Interpreting Your Next Tax Bill
The first quarter tax bills for fiscal year 2010 have been mailed. They are due August 3rd.
The fiscal year 2010 is from July 1, 2009 to June 30, 2010. Tax bills are issued on a quarterly basis, due: August 1, November 1, February 1, and May 1. If any of these dates fall on a weekend, the bill is due the following Monday.
The first two bills, mailed July 1st and October 1st, are preliminary bills and are based on the previous year’s tax plus an increase allowed according to Proposition 2 ½, debt exclusions and overrides. The actual tax rate is not determined until late November but the Town Accountant is estimating an increase to the tax levy of approximately 6%.
What does this mean to the individual taxpayer? If all the assessed values remained the same for all properties, a property owner would have to pay a 6% increase in property taxes.
Following is an example of the change in taxes based on the levy increase applied to the median single-family assessment.
Median FY2009 assessed value $848,000
(x) FY2009 tax rate per $1000 of value $9.47
Fiscal Year 2009 median taxes $8,030
(+) Projected Increase 6.0%
Estimated median taxes for fiscal year 2010 $8,512
The $8,512 is used to calculate a preliminary tax payment for the first and second quarter. $2,128 is due August 3, 2009 and $2,128 is due November 2, 2009.
In November the fiscal year 2010 assessed values are finalized. The Board of Selectmen will vote on a tax rate that will cover all of the Town’s fiscal year expenses as voted at the annual town meeting. (Total value of all property divided by the total taxes to be raised = tax rate)
The new tax rate is then applied against the new assessments to determine the actual taxes for each individual property. From the actual taxes we subtract payments that were made August 3rd and November 2nd. The remainder of the taxes due is divided into the last two payments due February 1, 2010 and May 1, 2010.
When analyzing the total tax obligation from one year to the next, be sure to look at the total. Do not multiple any single payment by four. Very seldom are the four payments all equal.
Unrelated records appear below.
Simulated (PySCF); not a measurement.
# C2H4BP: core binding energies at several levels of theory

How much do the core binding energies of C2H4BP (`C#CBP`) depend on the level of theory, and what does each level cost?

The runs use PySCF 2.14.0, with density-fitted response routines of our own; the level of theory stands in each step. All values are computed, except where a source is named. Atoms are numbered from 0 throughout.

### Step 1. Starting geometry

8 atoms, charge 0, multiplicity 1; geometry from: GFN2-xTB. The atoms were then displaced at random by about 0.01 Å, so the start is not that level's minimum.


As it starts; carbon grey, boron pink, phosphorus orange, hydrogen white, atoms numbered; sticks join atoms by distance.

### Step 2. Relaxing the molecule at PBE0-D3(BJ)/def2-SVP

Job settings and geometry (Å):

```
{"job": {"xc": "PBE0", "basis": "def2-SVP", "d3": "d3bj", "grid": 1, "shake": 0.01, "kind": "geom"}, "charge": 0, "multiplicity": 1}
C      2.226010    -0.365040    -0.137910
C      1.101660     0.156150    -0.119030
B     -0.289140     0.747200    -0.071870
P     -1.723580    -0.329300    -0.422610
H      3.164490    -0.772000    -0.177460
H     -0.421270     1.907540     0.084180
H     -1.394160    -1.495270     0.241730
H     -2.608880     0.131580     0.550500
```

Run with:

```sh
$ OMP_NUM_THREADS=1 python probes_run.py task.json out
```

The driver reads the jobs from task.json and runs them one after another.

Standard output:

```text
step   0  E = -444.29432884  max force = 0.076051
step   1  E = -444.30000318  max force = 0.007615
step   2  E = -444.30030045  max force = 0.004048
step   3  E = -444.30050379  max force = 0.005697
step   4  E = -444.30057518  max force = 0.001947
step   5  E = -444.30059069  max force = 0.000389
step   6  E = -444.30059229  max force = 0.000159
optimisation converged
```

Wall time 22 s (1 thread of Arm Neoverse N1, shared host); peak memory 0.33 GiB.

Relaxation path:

An override becomes a permanent addition to the Town’s levy limit. Debt exclusion disappears after the debt is paid. Both overrides and debt exclusions are mechanisms that were put into place within Proposition 2½ and are ways for the Town to increase the annual levy limit by more than 2½%. Additional material on Proposition 2½, overrides, and debt exclusions is available in the assessors’ office.